The Capital Asset Pricing Model specifies that the expected return on an asset is a function of the market rate of return plus another factor ("Beta") for the covariance of that asset with the market portfolio. The intuition is that pro-cyclical assets are riskier and thus they must give you higher expected return. But I don’t buy the whole Beta bit, especially not for equity markets:
1. For the marginal investor today, the marginal utility of money doesn’t vary much across world-states. Let’s say you expect to earn a few million dollars over your lifetime and you have access to capital markets. How much do you care about the covariance of a single stock?
2. Tossing in any second variable will improve predictive performance of the model. To me the broader multi-factor models just look like data mining.
3. I can see that Beta might lower the expected return to holding gold, a traditional safe harbor in tough times. I just don’t believe Beta matters for most equity assets. Yes construction is pro-cyclical but does this affect real world thinking about which stocks to buy? I think views on cyclicality are dwarfed by idiosyncratic expectational factors about particular facts of the world.
4. Unlike say, profit maximization, CAPM-reasoning will not evolve in the marketplace unless people are at some level aware of the fundamental principals of the theory and take care to minimize systematic risk. If you are ignorant of CAPM you might have lower utility but you needn’t earn less money over time. You don’t drop out of the marketplace as a broken down beggar.
5. People compartmentalize their fears. Insofar as you worry about systematic risk it will affect your human capital decisions and real estate decisions, not your equity investments.
6. Risk affects your equity investments by getting you to diversify. The story ends there. Greater fear might mean you buy more individual stocks, but you don’t look into their Betas to prefer one stock over another.

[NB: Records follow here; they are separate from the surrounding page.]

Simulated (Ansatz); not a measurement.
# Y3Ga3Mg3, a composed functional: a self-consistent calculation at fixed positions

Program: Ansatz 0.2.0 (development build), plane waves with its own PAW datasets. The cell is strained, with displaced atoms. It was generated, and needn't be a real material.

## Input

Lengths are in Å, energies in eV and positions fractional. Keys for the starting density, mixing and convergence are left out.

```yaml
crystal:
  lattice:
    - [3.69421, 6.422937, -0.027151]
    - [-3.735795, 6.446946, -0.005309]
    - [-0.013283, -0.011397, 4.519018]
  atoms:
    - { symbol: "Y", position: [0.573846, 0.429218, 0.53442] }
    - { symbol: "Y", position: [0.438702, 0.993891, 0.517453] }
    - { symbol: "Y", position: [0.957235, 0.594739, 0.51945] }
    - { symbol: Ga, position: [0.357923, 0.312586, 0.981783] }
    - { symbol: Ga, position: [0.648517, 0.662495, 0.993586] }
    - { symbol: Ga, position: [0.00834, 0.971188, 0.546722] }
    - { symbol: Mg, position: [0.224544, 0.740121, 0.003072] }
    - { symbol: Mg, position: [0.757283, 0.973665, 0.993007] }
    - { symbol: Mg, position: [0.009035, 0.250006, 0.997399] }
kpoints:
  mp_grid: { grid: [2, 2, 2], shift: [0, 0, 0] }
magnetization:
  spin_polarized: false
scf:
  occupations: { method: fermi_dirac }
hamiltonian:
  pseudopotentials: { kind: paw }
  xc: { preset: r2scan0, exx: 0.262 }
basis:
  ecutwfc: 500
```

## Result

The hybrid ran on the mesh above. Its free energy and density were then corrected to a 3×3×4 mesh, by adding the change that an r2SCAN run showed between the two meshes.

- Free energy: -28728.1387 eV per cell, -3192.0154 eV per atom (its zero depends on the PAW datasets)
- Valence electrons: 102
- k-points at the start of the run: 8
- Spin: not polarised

7. Did I mention that ex post Beta is not always accurate as a predictor of future Beta?
8. Fama and French have shown that the line connecting Beta and expected returns has an almost flat slope, at least if we adjust for the size of a firm relative to its book value.
For risky equity assets in the United States, my preferred economic model is simple. Expected return equals seven. That is my model, "Seven."
Plus of course an random or error term. How’s that for Occam’s Razor?